This is a quote from the curator of the project, Lauren Ross, "Since the nineteenth century, the Hudson has been associated both with Arcadian beauty and industrial development, perceptions both simultaneous and contradictory. Today one can view fading remnants of the river as an active shipping port, as well as recent attempts to return it to a more 'natural' state through the development of park areas and pedestrian walking paths, including the High Line itself." As Hegarty describes it, her piece will "appear as if nature has become the artist, altering the idealized image of the early American wilderness to be a more layered representation of the area and times today."
|Autumn on the Hudson Valley with Branches|
|Autumn on the Hudson Valley with Branches|
7. Some of your artwork seems destructive or perhaps a bit melancholic. Is this by design or is our interpretation flawed?I don't set out to make a melancholic artwork, but that seems to be how things turn out. I have conceptual ideas but am also a very process oriented artist, so my work is very much "mine" in that is a channel for my internal state. I am interested in transformation so the destruction is a means to an end, to allow the piece to take on a new form, or create a ground for new things to grow. I like idea that things need to "break down" before there is a "break-through". There is also more and more work out there that references decay and destruction and I think it's also a reflection of the anxiety of our times.
|Still Lives with Crows|
8. What leisure activities do you like to participate in when you are not working? What do you find most relaxing?I like to watch movies, go to museums, read, take walks in the Brooklyn Botanic Garden (I live across the street), get coffee with friends. My favorite leisure activity would be taking a walk in the woods or on the beach, which I haven't had much time to do lately and can be hard to accomplish in the city.
9. What other artists do you draw inspiration from? If you could work on a joint project with one of them, who would it be and why?
This is a common interview question and I always have trouble answering it. Here's what I wrote for a previous interview (where the artists could be living or dead)
I'm not good with favorites or absolutes, there are so many people it would be amazing to work with but here's what I'm saying today. So today I will say Duchamp and maybe we would just play chess and the collaboration is our moment in time together. I would want to collaborate with someone whose media and work is different than mine, so I'd almost prefer a writer or a film-maker, like Hitchcock or Edgar Allen Poe. I don't know what the final result would be, I think that is the specialness of collaboration, that it is something completely unexpected brought about by conversation. Maybe if Poe were alive he would write a story about a painting that kills people when they look at it, maybe someone has already written this story. Then I try to make the painting which Poe looks at and then rewrites the story to include me and the new painting and then that influences how I change the painting and somehow I get caught in his story and can only get out by destroying the painting or killing Poe. Then Hitchock makes a movie about it. Or maybe that is more of a collaboration to do with Italo Calvino and Charlie Kaufman.

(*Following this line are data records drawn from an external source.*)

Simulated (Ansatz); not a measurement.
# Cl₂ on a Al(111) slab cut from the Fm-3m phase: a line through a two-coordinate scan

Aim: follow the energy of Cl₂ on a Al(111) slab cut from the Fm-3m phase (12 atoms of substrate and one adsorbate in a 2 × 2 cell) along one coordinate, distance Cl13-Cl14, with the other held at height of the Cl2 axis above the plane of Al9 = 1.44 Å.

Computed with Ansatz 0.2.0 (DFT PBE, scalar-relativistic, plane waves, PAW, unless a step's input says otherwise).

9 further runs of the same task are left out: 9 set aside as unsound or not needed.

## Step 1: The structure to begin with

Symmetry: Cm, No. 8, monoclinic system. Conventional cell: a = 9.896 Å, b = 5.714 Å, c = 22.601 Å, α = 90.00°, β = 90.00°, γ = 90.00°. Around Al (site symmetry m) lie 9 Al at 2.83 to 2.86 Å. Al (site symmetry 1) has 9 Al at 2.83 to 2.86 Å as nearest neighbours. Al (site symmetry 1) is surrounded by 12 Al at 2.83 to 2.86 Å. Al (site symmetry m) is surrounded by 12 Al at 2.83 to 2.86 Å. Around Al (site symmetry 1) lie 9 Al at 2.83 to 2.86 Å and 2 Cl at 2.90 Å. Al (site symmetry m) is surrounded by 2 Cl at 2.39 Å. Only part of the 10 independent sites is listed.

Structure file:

10. What are your future plans as an artist? Any dream project that you would absolutely love to work on?
As I am often recreating artworks from American art history, I have been wanting to work within museum collections for a while. I am very excited about the project I am working on now which will be shown in May 2013. I am creating three special projects in three historic early American period rooms in the Brooklyn Museum titled "Alternative Histories". I would love to work in the future with more museums. A dream venue would be the Metropolitan Museum of Art where I would insert one of my pieces within their American Collection.
11. One piece of advice that you would like to give to budding and aspiring artists?
Plan to make your best work when you are 90 years old. A fast rising star has far to fall so it is not always the best trajectory. Don't be under the illusion that you will make a fortune off your work, only a very small percentage of artists do that while the majority of artists will have to work a second job like teaching or art handling. Stay close to your community of artist peers and be generous with sharing information. Your peers will your biggest support.
Thanks Valerie for taking out the time and doing this interview with us. We'd like to wish you the very best for the future.